Well, we should look up the melting point of gold first. It's $1064^{\circ} C$ $1064^@ "C"$ , so we can safely assume that only heating is involved (and not melting).

The heat flow equation is to be used at constant atmospheric pressure:

$q_P = mC_PDeltaT$ ,

where:

$q_P$ is the heat flow at constant pressure.

$m$ is the mass of the object in $"g"$ with specific heat capacity $C_P$ in $"J/g"^@ "C"$ . You must already have the specific heat capacity of gold memorized, because you didn't put it in the question. :D

$DeltaT$ is the change in temperature in the appropriate units. (What should we use, $""^@ "C"$ or $"K"$ ? Does it matter for changes in temperature?)

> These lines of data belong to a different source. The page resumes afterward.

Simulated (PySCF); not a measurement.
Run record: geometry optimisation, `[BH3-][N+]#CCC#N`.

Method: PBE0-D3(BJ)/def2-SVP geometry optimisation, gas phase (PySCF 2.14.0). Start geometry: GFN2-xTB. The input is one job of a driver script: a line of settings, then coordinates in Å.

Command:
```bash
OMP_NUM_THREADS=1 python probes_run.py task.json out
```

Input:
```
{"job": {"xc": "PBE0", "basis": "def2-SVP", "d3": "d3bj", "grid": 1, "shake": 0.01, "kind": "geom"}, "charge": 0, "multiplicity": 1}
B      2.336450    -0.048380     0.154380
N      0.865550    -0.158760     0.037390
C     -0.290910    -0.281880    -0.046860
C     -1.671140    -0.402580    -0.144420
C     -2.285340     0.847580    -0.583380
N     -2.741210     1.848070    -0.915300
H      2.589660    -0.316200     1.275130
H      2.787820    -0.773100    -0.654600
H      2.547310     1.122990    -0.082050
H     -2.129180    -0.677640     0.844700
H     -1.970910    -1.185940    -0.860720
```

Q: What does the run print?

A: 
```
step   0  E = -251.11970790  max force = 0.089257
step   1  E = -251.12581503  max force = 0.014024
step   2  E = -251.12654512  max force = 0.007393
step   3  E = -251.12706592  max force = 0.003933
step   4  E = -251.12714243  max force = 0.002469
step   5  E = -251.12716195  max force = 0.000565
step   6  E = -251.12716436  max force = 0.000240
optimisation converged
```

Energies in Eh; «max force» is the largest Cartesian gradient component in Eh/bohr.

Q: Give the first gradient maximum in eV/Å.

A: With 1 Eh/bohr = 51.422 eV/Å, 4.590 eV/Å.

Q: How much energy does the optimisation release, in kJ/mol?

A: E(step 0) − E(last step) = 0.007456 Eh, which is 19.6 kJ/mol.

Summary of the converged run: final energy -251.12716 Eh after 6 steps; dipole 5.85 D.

Thus, if we assume the specific heat capacity does not change in this temperature range, the heat absorbed is

$color(blue)(q_P) = (4.25 xx 10^3 "g Au")("0.129 J/g"^@ "C")(197.0 - 15.5^ @"C")$

$=$ $9.95 xx 10^4$ $"J"$

$=$ $color(blue)("99.5 kJ")$

At constant pressure, the heat flow is also related to the molar enthalpy:

$DeltabarH = q_P/(n_"obj")$

where $n_"obj"$ is just the mols of the object.

Therefore, the enthalpy for this heating process at constant pressure is:

$color(blue)(DeltabarH) = ("99.5 kJ")/(4.25 xx 10^3 cancel"g Au" xx "1 mol"/(196.96657 cancel"g Au"))$

$=$ $color(blue)("4.61 kJ/mol")$ to three sig figs.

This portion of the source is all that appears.